20 October 2022, Rome: With rural hunger at very high levels in Central America’s Dry Corridor region, the time has come to “turn this emergency corridor into a corridor of opportunities,” QU Dongyu, Director-General of the Food and Agriculture Organization of the United Nations (FAO), said Tuesday during the World Food Forum.
“More than half of the 10 million people living in the area, which extends between Guatemala, Honduras, El Salvador, Costa Rica and Nicaragua, are engaged in agricultural activities, and more than 73 percent of the rural population live in poverty, with 7.1 million severely food insecure and 1.3 million children under the age of 5 stunted,” Qu said.
He spoke at a special high-level event on the Dry Corridor Regional Initiative, part of the Hand-in-Hand Investment Forum taking place this week at FAO Headquarters.
Increasingly frequent and adverse climate impacts have exacerbated the situation, “causing many farmers to abandon their tools, their animals and their land, and forcing an increasing number of people to migrate,” the Director-General said.
“We need to create hope for those people who wish to stay and not move away from their home,” he added.
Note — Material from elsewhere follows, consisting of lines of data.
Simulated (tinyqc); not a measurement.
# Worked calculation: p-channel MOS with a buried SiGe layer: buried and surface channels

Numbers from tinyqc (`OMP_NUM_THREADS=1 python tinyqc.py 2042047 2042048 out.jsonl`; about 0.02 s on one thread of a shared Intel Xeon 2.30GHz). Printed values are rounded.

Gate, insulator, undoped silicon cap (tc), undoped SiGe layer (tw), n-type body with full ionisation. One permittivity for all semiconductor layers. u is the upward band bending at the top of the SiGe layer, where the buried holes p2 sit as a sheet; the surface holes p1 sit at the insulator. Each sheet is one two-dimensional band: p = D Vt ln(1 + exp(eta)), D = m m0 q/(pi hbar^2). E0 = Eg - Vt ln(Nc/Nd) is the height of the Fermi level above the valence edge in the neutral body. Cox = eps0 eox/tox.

“The Hand-in-Hand Initiative supports the process, together with key regional partners. Hand-in-Hand joint efforts support the implementation of nationally and regionally led ambitious programmes, to accelerate agrifood systems transformation. It uses advanced geospatial modeling and analytics as well as a robust partnership-building approach to accelerate the market-based transformation of agrifood systems. To raise incomes, improve the nutritional status and well-being of poor and vulnerable populations, and strengthen adaptation and resilience to climate change,” the Director-General said.
Four investment plans for building resilience in the Dry Corridor region are being presented to potential partners during matchmaking sessions during the Investment Forum. They are focused on boosting access to markets, water supply systems, digital soil mapping and agricultural climate risk zoning, and were prepared under the leadership of the Central American Integration System (SICA), Central American Agricultural Council (CAC), Central American Commission for Environment and Development (CCAD) and the Central American Economic Integration Secretariat (SIECA).
Focus on outcomes
FAO Deputy Director-General Beth Bechdol told those participating, who included government ministers, officers from multilateral development banks and representatives of the private sector, as well as other stakeholders, that donors have a very keen interest in this particular project due to its potential for demonstrable success as it is focused on outcomes as opposed to outputs.
The real issue is how many people can be pulled out of poverty, can stay on their farms and in their communities, and have their children stay in school, she added noting that collaboration from all stakeholders was critical, and that the Initiative’s comprehensive approach to assessing productivity opportunities is exactly the kind of starting point to draw in the private sector. It provides granular indications essential for investors who need to know how and where to act.
Some 20 countries have presented specific investment plans at the Investment Forum. Two other regional initiatives, one for the Sahel region and one for a Panama Food Hub, have also been showcased.
FAO Chief Economist Maximo Torero emphasized the need to start the change in the Dry Corridor region based on science and innovation that the Hand-in-Hand Initiative brings in order to achieve the needed agrifood systems transformation.